Utility company Severn Trent has launched a 10-year inflation-linked corporate bond.
The bond, which will pay interest twice a year, pays a rate of 1.3% adjusted for changes in the Retail Prices Index (RPI).
On maturity, if RPI has fallen, Severn Trent will repay the bonds at no less than their face value. The retail bonds will be available in denominations of £100 and available from stockbrokers and wealth managers.
The RPI had a measure of 3.1% in May, falling from 3.5% in April. The measure of inflation, which includes mortgage interest payments and council tax, has fallen for eight consecutive months, down from a high of 5.6% in September.

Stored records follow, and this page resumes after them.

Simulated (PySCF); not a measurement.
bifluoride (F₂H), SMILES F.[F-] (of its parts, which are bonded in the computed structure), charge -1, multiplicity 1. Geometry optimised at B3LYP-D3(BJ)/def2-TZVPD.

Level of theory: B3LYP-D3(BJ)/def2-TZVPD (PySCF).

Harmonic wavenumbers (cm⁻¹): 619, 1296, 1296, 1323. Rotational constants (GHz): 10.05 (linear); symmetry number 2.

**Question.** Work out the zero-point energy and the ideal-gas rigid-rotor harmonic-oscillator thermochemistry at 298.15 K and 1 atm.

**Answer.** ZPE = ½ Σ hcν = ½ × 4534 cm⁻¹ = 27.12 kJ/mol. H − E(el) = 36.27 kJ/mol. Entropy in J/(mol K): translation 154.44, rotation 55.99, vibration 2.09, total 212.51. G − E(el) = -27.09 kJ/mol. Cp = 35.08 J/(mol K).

The water company aims to raise £2.5 billion from the bond issue.
Investor demand
Mike McKeon, chief financial officer at Severn Trent, says the new bond will diversify the company's traditional funding sources, as well as meeting investor demand for inflation-linked products.
The offer period for the bond will close on 4 July, and the bonds will be issued on 11 July. They are expected to list on the London Stock Exchange's Order Book for Retail Bonds (ORB).
Despite a slowing rate of RPI, investor demand for these products hasn't waned. In December, Tesco Bank launched an inflation-linked bond that raised £60 million in just a week. Then in May, the retail bank unveiled a fixed-rate bond paying 5%.
National Grid, property company Places for People and Provident Financial also listed retail bonds on the ORB last year.
This article was written for our sister website Money Observer
RPI
Replaced as the official measure of inflation by the consumer prices index (CPI) in December 2003. Both the Retail Price Index and CPI are attempts to estimate inflation in the UK, but they come up with different values because there are slight differences in what goods and services they cover, and how they are calculated. Unlike the CPI, the RPI includes a measure of housing costs, such as mortgage interest payments, council tax, house depreciation and buildings insurance, so changes in the interest rates affect the RPI. If interest rates are cut, it will reduce mortgage interest payments, so the RPI will fall but not the CPI. The RPI is sometimes referred to as the “headline” rate of inflation and the CPI as the “underlying” rate.
Inflation
An increase in the general level of prices that persists over a period of time. The inflation rate is a measure of the average change over a period, usually 12 months. If inflation is up 4%, this means the price of products and services is 4% higher than a year earlier, requiring we spend and extra 4% to buy the same things we bought 12 months ago and that any savings and investments must generate 4% (after any taxes) to keep pace with inflation. Since 2003, the Bank of England has used the consumer prices index (CPI) as its official measure of inflation (see also retail prices index).
Corporate bond
Corporate bonds are one of the main ways companies can raise money (the other is by issuing shares) by borrowing from the markets at a fixed rate of interest (the reason why they are also known as “fixed-interest securities”), which is called the “coupon”, paid twice yearly. But the nominal value of the bond – usually £100 – can fluctuate depending on the fortunes of the company and also the economy. However it will repay the original amount on maturity.